The concert programme contained some wonderful music. Parry’s I Was Glad (sung from memory) was a majestic opener to the proceedings. Ireland’s Greater Love Hath No Man is a familiar church anthem but it’s much rarer – and very interesting – to encounter it in the composer’s own orchestration: I’ve never heard this version performed live prior to this concert, though I’ve heard it on disc. The Hymn of Jesus is an astonishing work. It was composed in 1917, only five years after Parry penned Ode on the Nativity. I’ve always been thrilled by the daring of Holst’s writing in this piece but working on it in intensive rehearsals for several weeks brought home to me just how startlingly original is much of the writing, not least in terms of the harmonies and rhythms. When Elgar wrote The Dream of Gerontius in 1900 there had never been any like it before in English choral music. Fast forward seventeen years and I think the same statement could be made about Holst’s visionary masterpiece. Parry’s Ode on the Nativity is a very fine piece. The music is at various times tender, majestic or exultant in tone. Written for the 1912 Three Choirs Festival (in Hereford that year), it is most attractively laid out for chorus and orchestra with, as previously mentioned, an important solo soprano role. It plays for just under half an hour and I’m at a loss to understand why it’s not more frequently heard, not least because it is most rewarding to sing. Perhaps a new recording in Parry’s centenary year would help its cause. The only recording the work has ever received – a fine one conducted by Sir David Willcocks (review) – is now nearly forty years old. To close the concert, Jerusalem was sung by everyone: what an uplifting tune Parry composed for Blake’s words! This programme was meat and drink to Adrian Partington, who galvanised his forces throughout the evening.
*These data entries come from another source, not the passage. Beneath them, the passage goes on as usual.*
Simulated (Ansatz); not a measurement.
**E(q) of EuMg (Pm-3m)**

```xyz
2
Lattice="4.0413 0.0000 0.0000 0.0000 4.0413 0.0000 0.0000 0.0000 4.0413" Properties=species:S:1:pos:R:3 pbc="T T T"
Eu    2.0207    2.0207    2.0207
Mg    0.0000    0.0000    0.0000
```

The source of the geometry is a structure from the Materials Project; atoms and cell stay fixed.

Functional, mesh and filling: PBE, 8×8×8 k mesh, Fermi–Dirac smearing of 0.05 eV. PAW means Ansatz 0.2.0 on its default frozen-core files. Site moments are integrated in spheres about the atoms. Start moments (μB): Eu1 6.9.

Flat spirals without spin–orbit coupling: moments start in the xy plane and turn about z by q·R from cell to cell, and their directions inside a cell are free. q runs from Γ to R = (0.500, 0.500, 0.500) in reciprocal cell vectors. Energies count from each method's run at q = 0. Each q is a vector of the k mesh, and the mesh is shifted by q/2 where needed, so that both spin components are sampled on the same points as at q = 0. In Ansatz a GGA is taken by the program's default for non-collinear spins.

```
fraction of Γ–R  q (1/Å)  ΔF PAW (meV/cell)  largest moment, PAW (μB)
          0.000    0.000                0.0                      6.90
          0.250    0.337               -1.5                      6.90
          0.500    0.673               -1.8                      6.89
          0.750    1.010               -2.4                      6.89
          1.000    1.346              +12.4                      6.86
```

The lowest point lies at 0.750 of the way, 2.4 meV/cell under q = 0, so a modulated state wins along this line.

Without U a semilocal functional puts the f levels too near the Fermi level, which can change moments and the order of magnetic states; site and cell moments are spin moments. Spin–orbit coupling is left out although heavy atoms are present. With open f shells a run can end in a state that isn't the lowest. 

The same forces will reassemble at the Royal Festival Hall on Thursday 10 May to perform again much of Saturday’s programme. The ‘Tallis’ Fantasia will be performed, as will all three Parry pieces – when was the last time London heard the Ode on the Nativity, I wonder? The programme will be further enriched by the Elgar Cello Concerto with Natalie Clein as soloist.
The musical fare was on a smaller scale on the following day. The Cathedral Choir served up generous helpings of Parry’s music at Eucharist and Evensong – and Vaughan Williams’ sublime Mass in G minor was sung at Eucharist. As the day drew to a close I attended a short concert by the Saint Cecilia Singers. This is an excellent chamber choir which comprises many expert local singers. The choir was founded in 1949 by Donald Hunt when he was Assistant Organist at Gloucester Cathedral and by tradition his successors in that post have continued to conduct the choir. Since 2014 Jonathan Hope, the cathedral’s Assistant Director of Music has led the choir. For today’s concert 33 singers (10/9/6/8) were listed in the programme. The performance took place in the quire of the cathedral with the singers placed on the altar steps. This was an ideal location because the music benefitted from the natural resonance of the building yet the quire was a sufficiently intimate venue that there was no lack of clarity.
First, we heard music by two Parry pupils. The first of Holst’s four sets of hymns from the Sanskrit Rig Veda was the only accompanied music on the programme: the piano part was in the capable hands of Derek Harris. It’s a long time since I’ve heard these particular pieces, which date from 1908-10. In ‘Battle Hymn’ Jonathan Hope drove the martial rhythms along excitingly and I admired the choir’s incisiveness. ‘Hymn to the Unknown God’ is also a march, but a much slower one. The music’s air of mystery was well conveyed and the choir’s dynamic control was admirable as they built up to and then retreated from the big central climax. ‘Funeral Hymn’ is the longest and most complex of the set. I thought this was very well done. The two part-songs by Frank Bridge, both Shelley settings, were new to me but I learned from the programme notes by David Thompson – the excellent annotator for all the music performed this weekend – that they were composed in 1903. Autumn contained some searching harmonies but even more impressive at a first hearing was Music when Soft Voices Die. Here Bridge set Shelley’s words to very beautiful music which matched the mood of the words very acutely. Splendidly performed by the Saint Cecilia Singers, this part-song was something of a discovery for me.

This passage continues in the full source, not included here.